The mission of the security operations center (SOC) has historically focused on the coordination of a multilayered defense to detect, prevent and manage threats that could compromise the integrity of the technology infrastructure, business services or data. The security operations center framework allows users to stay ahead of emerging threats by analyzing security intelligence feeds, identifying relevant vulnerabilities, building use cases, developing rules, adding data sources, optimizing response procedures, and supporting ongoing rule tuning and management.
However, several key trends are transforming the security operations center mission, processes, functions, staffing and core capabilities. Below are four of the most significant changes driving this evolution.

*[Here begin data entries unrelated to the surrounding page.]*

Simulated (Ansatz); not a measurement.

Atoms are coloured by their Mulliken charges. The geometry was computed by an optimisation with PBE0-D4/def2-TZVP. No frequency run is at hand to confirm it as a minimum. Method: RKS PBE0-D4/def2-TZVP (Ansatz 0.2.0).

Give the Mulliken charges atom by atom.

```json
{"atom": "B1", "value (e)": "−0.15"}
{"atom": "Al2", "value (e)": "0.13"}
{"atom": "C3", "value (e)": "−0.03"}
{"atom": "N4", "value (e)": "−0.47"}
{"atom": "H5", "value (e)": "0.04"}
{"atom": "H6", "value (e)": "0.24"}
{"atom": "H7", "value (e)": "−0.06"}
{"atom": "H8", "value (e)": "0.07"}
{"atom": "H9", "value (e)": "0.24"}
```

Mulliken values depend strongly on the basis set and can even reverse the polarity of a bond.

- The migration to cloud-based infrastructure is transforming infrastructure and the associated monitoring into commodities. This approach relies on current technology and leverages automated patching to reduce exposure to known vulnerabilities.
- According to IBM X-Force Threat Research, the current threat landscape consists of 58 percent known threats and 42 percent unknown threats. This ratio is changing — in less than three years, the number of unknown threats will likely exceed the number of known threats.
- Cybercrime is growing around the world. Fraud and cybercrime are the U.K.’s most common offenses, with an estimated 3.6 million fraud crimes and an additional 2 million related to computer misuse. While other areas of crime, such as theft, are dropping, 1 in 10 adults reported that they had fallen victim to fraud or some other form of cybercrime, including a 39 percent increase in fraud against U.K.-issued cards.
- Digital transformation is changing nearly every aspect of business operations. It will require security professionals to be partners in the collaboration, planning, design, deployment and monitoring of these new processes.
Overhauling the Security Operations Center
To adapt to these trends, security teams must update their vision, mission and strategy to manage the transformation of SOC capabilities. Most SOCs begin their journey with a focus on infrastructure monitoring, which has long been considered the minimum level of monitoring for the SOC. As companies move more of their infrastructure to the cloud, however, this monitoring is increasingly the domain of cloud providers. The SOC must shift its focus toward validating the monitoring that is provided as part of the cloud service offering.
As the ratio of known to unknown threats skews toward the latter, the SOC must also find more efficient ways to deal with known vulnerabilities and create new capabilities to deal with unknown hazards. IBM is working with its clients to automate many of the activities related to the management of known threats, including:
- Threat taxonomy;
- Use case requirements;
- Rule requirements and design;
- Rule tuning and rule performance assessment;
- Automation of level 1 monitoring functions (e.g., review alert, check for duplicates, check for false positives, public and private contextual data enrichment, classification decisions and disposition decisions);
- Rule response procedures; and
- Automation of mitigation steps.
This work must be automated through a combination of scripting, machine learning and cognitive analytics and executed by data scientists who are well-versed in these advanced analytical methods. Investment in this automation will free up SOC teams to identify and analyze unknown threats.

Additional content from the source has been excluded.